Irvine, Calif., July 26, 2018 - A team of scientists from the University of California, Irvine has found evidence of significant mass loss in East Antarctica's Totten and Moscow University glaciers, which, if they fully collapsed, could add 5 meters (16.4 feet) to the global sea level.
In a paper published this week in the American Geophysical Union journal Geophysical Research Letters, the glaciologists estimate that between April 2002 and September 2016, the two glaciers lost about 18.5 billion tons of ice per year - equivalent to 0.7 millimeters (0.03 inches) of global sea level rise over the analyzed time period.
UCI's researchers discovered this by applying a locally optimized technique to data from NASA's Gravity Recovery & Climate Experiment satellite mission, combined with mass balance approximations from regional atmospheric climate models and ice discharge measurements by NASA's Operation IceBridge and Measures projects.
"For this research, we used an improved methodology with GRACE data to retrieve the mass loss in an area undergoing rapid change," said lead author Yara Mohajerani, a graduate student in UCI's Department of Earth System Science. "By overlaying these data with independent measurements, we improve our confidence in the results and the conclusion that Totten and Moscow University are imperiled."
Making up roughly two-thirds of the Antarctic continent, East Antarctica has been viewed by polar researchers as less threatened by climate change than the volatile ice sheets in West Antarctica and the Antarctic Peninsula.
"Both of these glaciers are vulnerable to the intrusion of warm ocean water and hold considerable potential for sea level rise," said co-author Eric Rignot, Donald Bren Professor and chair of Earth system science at UCI. "This work highlights that East Antarctic glaciers are as important to our future as those in the continent's western regions."

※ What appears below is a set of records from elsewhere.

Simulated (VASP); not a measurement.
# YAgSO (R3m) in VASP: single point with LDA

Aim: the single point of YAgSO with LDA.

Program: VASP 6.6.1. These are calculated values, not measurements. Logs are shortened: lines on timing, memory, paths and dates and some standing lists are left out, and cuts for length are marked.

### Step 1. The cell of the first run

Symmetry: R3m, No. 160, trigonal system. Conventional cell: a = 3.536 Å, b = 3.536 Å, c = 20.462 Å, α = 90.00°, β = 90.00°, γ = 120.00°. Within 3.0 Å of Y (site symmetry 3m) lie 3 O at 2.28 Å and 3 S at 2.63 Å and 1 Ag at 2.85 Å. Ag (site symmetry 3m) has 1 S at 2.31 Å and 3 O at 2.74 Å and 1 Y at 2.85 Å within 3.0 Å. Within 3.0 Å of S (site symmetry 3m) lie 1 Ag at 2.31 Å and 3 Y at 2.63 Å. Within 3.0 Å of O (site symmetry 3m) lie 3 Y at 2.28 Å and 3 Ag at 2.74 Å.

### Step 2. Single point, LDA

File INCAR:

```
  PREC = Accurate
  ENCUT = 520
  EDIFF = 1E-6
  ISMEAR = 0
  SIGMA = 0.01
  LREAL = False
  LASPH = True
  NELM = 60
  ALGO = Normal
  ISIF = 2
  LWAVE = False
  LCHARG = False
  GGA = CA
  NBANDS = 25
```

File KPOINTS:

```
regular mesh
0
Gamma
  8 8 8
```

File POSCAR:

According to co-author Isabella Velicogna, professor of Earth system science, it's challenging to study the Totten and Moscow University glaciers because the signal of change is much weaker than that of their counterparts in the west.
"In this remote part of the world, the data from GRACE and other satellite missions are critical for us to understand the glacier evolution," she said.
The research was supported by NASA's GRACE and GRACE Follow-On, cryosphere, terrestrial hydrology, and National Student Leadership Conference programs. GRACE was a joint mission of NASA and the German Aerospace Center.